To hear the head coach tell it, the head coach is the one who screwed everything up, and Jackie Sherrill barked out a chuckle that fell somewhere in the neutral zone between only half-kidding and only half-serious.
"That team was probably the best array of talent assembled at one time in one place that I'd ever been connected with," he said on the phone last week. "I mean very, very talented. The head coach should have been fired for not winning every game."
Thirty years ago this month, Sherrill brought together at the University of Pittsburgh a roster so athletic and so endowed with menacing football instincts that it was positively scary.
"The first day they were in full pads, I put the ball on the 3-yard line at the end of practice," Sherrill remembers. "If the offense scored, they could go in, and the defense had to run. If the defense stopped them, they could go in, and the offense had to run. I ran two plays, and I stopped it. We never wore full gear again. They would have hurt each other.

"Even in just shoulder pads, they'd go at each other. We had a week off before we played Penn State, and I had them in sweats, but they were at each other all the time and I had to put the shoulder pads back on them."
Two of them -- a classic mauler named Russ Grimm and a virtually unblockable defensive end named Rickey Jackson -- were inducted into the Pro Football Hall of Fame Saturday, and a third, Dan Marino, beat them there by five years.
The 1980 Pitt Panthers had three players taken in the first round of the NFL draft, 11 in the first five rounds, and 18 in pro training camps the next summer. And very few of them came onto Pitt's campus as freshmen thinking about Canton.
Grimm was a quarterback and a linebacker from Scottdale with few big-school options. Jackson was better regarded as a basketballer.
"The amazing thing about it was the very thing I've been trying to explain to coaches for years," Sherrill said. "We all get mesmerized by the beauty recruit. We don't spend enough time in the evaluation of how to get players.
"Rickey Jackson [out of Pahokee, Fla.] was not recruited by Florida, Florida State or Miami. Russ Grimm was not recruited at all by big schools. Grimm was 215 pounds. You say, 'Why did you make him an offensive lineman?' Because we knew he was a player, like Rickey Jackson. They could play anywhere. They're players."
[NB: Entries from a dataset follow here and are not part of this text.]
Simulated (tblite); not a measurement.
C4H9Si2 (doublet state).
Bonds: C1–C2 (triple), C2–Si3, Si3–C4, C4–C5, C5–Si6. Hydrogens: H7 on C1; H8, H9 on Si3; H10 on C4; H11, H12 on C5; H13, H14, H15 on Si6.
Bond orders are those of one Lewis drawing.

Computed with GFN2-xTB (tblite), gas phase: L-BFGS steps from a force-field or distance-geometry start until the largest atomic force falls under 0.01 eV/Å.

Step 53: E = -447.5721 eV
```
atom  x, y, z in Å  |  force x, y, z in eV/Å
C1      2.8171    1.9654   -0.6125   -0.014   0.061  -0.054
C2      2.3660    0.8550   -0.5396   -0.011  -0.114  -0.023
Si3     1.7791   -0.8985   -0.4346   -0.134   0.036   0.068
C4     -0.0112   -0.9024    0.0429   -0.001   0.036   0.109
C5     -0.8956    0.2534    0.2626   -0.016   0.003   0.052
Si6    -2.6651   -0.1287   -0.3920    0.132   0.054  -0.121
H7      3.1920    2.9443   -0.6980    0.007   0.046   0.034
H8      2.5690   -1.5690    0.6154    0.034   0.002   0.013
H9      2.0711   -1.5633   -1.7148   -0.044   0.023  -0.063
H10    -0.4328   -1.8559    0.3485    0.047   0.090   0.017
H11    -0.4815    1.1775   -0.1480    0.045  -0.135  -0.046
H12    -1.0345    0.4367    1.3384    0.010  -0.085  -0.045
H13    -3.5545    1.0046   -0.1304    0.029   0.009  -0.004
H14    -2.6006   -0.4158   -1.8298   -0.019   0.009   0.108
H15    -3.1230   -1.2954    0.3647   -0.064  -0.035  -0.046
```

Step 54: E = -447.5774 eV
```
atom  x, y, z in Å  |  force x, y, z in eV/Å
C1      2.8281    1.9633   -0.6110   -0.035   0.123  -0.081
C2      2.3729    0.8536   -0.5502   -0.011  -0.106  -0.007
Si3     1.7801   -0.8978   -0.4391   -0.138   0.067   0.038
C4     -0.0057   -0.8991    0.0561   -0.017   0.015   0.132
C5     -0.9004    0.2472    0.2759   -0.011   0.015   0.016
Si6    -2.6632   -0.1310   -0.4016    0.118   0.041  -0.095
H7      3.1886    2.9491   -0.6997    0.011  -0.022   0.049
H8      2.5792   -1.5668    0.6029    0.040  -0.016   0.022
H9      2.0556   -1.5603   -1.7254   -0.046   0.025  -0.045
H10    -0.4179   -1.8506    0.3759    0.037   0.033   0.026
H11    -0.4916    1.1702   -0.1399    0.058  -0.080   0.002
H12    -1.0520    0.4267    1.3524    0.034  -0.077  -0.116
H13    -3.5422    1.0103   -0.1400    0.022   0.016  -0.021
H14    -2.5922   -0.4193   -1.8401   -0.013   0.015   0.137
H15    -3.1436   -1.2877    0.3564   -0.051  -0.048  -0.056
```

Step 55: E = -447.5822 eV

Grimm nearly transferred when Sherrill put him in a three-point stance, and if Jackson was clearly a nice player, he was no Rooster Jones.
"Everybody in the South wanted Rooster Jones [a Mississippi kid], but that whole class had only three really high-profile recruits, Hugh Green, Benji Pryor and Rooster Jones."
All five offensive linemen on that team played in the NFL, as did eight defenders from a unit that led the nation in total defense.
Naturally, on a sweaty night in Tallahassee, Oct. 11, Florida State beat them by two touchdowns.
Maybe it was the seven Pitt turnovers, maybe it was the deafening venue, but the blemish that would ultimately relegate those Panthers to No. 2 in the final polls (but still No. 1 in the New York Times computer rankings) went into history as a 36-22 spanking by a very good Seminoles team.
Sherrill, to this day, blames Sherrill.
"I made a mistake," he said. "We had a lot of players from the South. I allowed their families to come and see the kids at the hotel. By the time they got to the game, they were worn out, with all visiting with the cousins and the three or four other distant cousins ... that was my fault."
The following Saturday at Pitt Stadium, Marino hurt his knee against West Virginia, essentially ending his season. But what appeared in the moment to be a revolting development actually introduced the mountain of evidence that this was a Pitt team like no other, superior even to its national championship edition of 1976.
Rick Trocano, the quarterback Marino replaced the previous autumn when Trocano injured his knee, pretty much knew he wasn't getting the job back. He talked Sherrill into letting him play safety, telling him he'd played it in high school. He lied. But Trocano started at free safety until Marino went down, switched back to quarterback in that instant, and Pitt scored four touchdowns in eight minutes on the way to thumping the Mountaineers 42-14. Challenged only the early winter gloom at Penn State, where the Panthers won, 14-9, Pitt outscored its final seven opponents, 251-74. Nine of its 12 opponents scored nine points or fewer.
"I told you," said Sherrill, "that coach should have been fired. Who the hell was that coach?"
Should you be wondering, as was I (which caused a two-hour clickfest on the Pro Football Hall of Fame website), there was another college football team that had three future Canton inductees, and it played that very same autumn. The 1980 Southern California Trojans included Marcus Allen, Ronnie Lott and Bruce Matthews. They went 8-2-1.